Tea Leaves, Anyone?
BY: JIM McELROY, CFA
How will we know when the longest running bull market in stocks (or second longest, depending on the index) has finally run its course? The short answer is when the market declines by 20% or more, but that of course isn’t very helpful. What we really want to know is when the market will peak so that we can take our profits, invest them in something stable, and wait for the next bull market to begin. Unfortunately, there is no marker, statistic or digitized crystal ball that can provide us with that kind of certainty.
Markets are driven by the sum of all the opinions of individual investors and are often only occasionally informed by economic information. They are a study in mass psychology: it’s not only that to be successful one must accurately predict future news, but that one must also accurately predict the timing and direction of the market’s response to that future news. A somewhat cynical take on this issue is that one doesn’t necessarily need to know the future as much as to know when and if the market will come to believe that it is the future.
For example, a forecast that GDP for the current quarter will be up 5% (not, by the way, our forecast) would encourage investment if we knew it to be accurate, if we knew that the market had not already priced in this forecast and if we knew that the market’s response to rapid growth would not be fear that the Fed would raise interest rates to dampen inflation.
It’s never been easy to predict the future, but that doesn’t prevent us from trying. And although there are no flawless indicators, there are many statistics and relationships that have some history of success in predicting market direction. They’re certainly stronger indicators than tea leaves or haruspex (divination by analyzing the entrails of sacrificial animals)!
Bear markets tend to precede recessions by a time period somewhere between six months and a year. It would therefore seem logical to look to predictions about GDP and corporate earnings to get an idea of market direction.

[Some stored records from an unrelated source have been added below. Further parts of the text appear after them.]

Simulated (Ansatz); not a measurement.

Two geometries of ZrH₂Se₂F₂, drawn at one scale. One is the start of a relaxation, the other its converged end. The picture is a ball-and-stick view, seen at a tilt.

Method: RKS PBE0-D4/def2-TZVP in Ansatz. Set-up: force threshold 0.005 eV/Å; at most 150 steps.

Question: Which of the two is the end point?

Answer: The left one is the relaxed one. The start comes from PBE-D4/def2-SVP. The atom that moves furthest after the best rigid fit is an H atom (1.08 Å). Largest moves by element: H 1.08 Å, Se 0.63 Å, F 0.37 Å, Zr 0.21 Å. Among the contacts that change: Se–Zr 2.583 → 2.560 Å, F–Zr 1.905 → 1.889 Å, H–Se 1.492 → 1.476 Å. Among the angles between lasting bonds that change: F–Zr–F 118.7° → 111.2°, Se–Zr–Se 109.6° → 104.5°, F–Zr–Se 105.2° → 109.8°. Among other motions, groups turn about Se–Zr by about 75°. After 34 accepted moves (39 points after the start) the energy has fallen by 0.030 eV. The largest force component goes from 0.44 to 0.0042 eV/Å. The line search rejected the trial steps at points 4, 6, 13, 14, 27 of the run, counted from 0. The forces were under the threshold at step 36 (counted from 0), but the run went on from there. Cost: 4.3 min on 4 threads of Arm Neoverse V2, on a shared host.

There are several indices of leading indicators that purport to forecast recessions and expansions, but the Conference Board’s Index of Leading Economic Indicators (LEI) is probably the best known. The LEI is published every month and is based on the previous month’s readings of ten indicators believed to be accurate predictors of economic activity. Included among these indicators are the money supply (M2), the interest rate spread between ten-year U.S. Treasuries and Federal Funds, consumer expectations, manufacturers’ new orders, supplier deliveries, employment data, building permits and stock market performance.
A sharply falling LEI is a good predictor of a faltering and/or recessionary economy in the near future. Unfortunately, “the near future” is too short a period to be useful in avoiding a bear market. Since the stock market is itself a predictor of economic activity — it’s in the LEI, after all — by the time the LEI flashes red, the stock market has often already reacted.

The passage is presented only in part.